Understanding the Judicial System

The United States Judicial System

The federal government and every state government has a judicial system. The judicial system, also known as the judiciary, is embodied in the judicial branch of state and federal governments.

In criminal cases, the judiciary decides whether the executive branch of government can prove the criminal charges it brings beyond a reasonable doubt. If the executive branch meets that standard, the judicial branch chooses an appropriate punishment from the range of punishments authorized by the legislative branch of government.

The judiciary also resolves civil disputes. Most civil disputes involve a private party bringing a lawsuit against another private party, although some lawsuits are brought by or are filed against the government.

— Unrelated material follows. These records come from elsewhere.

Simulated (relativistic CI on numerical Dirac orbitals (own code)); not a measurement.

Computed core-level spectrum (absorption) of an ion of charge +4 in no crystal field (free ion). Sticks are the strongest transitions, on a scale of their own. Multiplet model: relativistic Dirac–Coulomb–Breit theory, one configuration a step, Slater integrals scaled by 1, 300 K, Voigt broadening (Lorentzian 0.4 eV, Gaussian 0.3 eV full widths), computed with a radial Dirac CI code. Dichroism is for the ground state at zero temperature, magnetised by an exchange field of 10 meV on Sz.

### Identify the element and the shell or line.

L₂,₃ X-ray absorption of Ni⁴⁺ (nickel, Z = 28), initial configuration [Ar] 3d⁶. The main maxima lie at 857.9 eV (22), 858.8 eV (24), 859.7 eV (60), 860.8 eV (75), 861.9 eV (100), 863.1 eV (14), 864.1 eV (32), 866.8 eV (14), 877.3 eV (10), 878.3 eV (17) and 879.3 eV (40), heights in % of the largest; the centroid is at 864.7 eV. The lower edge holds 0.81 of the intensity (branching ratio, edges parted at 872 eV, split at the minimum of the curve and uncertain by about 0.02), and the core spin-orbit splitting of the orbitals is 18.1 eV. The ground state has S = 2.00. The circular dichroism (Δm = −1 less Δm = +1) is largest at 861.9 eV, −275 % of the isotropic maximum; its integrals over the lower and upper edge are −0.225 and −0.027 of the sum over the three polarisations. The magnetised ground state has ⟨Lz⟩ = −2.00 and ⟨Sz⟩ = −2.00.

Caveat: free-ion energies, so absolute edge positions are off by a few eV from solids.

Some disputes are resolved by administrative courts that are part of the executive branch of government. Most administrative cases involve the enforcement of regulations that are created by administrative agencies. The judiciary generally has limited authority to review decisions made by administrative courts.

Federal Courts

Federal District Courts are trial courts where federal criminal charges are filed. Some civil cases can also be filed in these courts. The two types of lawsuits that are allowed in federal court include:

  1. Cases that raise a “federal question,” meaning the lawsuit is authorized by a federal statute or the federal Constitution; and
  2. Cases in which the parties reside in different states and the lawsuit seeks at least $75,000 in damages.

When a lawsuit is filed in state court that could have been filed in federal court, the defendant is usually allowed to “remove” the case to federal court. Many defendants do so because they think that federal courts are more favorable to defendants than state courts.

Federal trials in most civil cases can be decided by a jury. The jury in a federal civil trial must return a unanimous verdict. Federal judges can decide how many people will sit on the jury, although there must always be at least 6 jurors but not more than 12.

The final decision of a Federal District Court, whether made by a judge or jury, can be appealed to a Federal Court of Appeals. Each District Court is assigned to one of twelve circuits. And each of those circuits has a Court of Appeals that hears appeals from decisions of District Courts within that circuit.

State Courts

Depending on the state, the names given to state trial courts can vary. Common names include circuit courts, district courts, superior courts, and county courts. Some trial courts, such as juvenile and family courts, may only hear specific types of cases. Other courts might hear a wider variety of civil cases as well as criminal cases.

In civil cases, each state makes its own rules about the number of jurors that must decide the case and whether the jury must be unanimous. When a state does not require a jury to return a unanimous verdict, it usually allows a case to be decided by agreement of 3/4 or 5/6 of the jurors.

In criminal cases, most states require a unanimous verdict by a 12-person jury. Some states allow for smaller juries or criminal verdicts that are not unanimous; however, at some point the constitutional right to a jury in criminal cases is infringed when juries are too small or when small juries are allowed to return a verdict that is not unanimous.

States also have their own system of appellate courts. Some states have only one appellate court (typically called the state supreme court). Many states have created intermediate appellate courts (typically known as courts of appeal).

The losing party in a state trial court usually has the right to appeal. That appeal is taken to an intermediate appellate court if one exists, otherwise, it is taken to the state supreme court. The losing party on an appeal to the court of appeals can ask the state supreme court to review the court of appeals’ decision, but the supreme court usually has discretion to pick and choose the appeals it wants to hear.

Small Claims Court

Every state has a small claims court that hears civil cases of relatively small value (ranging from $2,500 to $15,000, depending on the state). These courts usually only hear specific cases such as evictions.

Small claims cases are usually decided by a judge, magistrate, or court commissioner, not by a jury. Procedures are simplified so that people can handle cases without needing the expertise of a lawyer.

U.S. Supreme Court

You might hear someone every once in a while threaten to take a case “all the way to the Supreme Court.” However, this rarely happens. The Supreme Court can consider cases that were decided by a Federal Court of Appeals. It can also hear cases decided by the highest state court, but only if the case raises federal issues.

For the most part, the Supreme Court has discretion to pick the cases it hears. In most years, the Supreme Court only agrees to decide about 2% of the cases it is asked to review.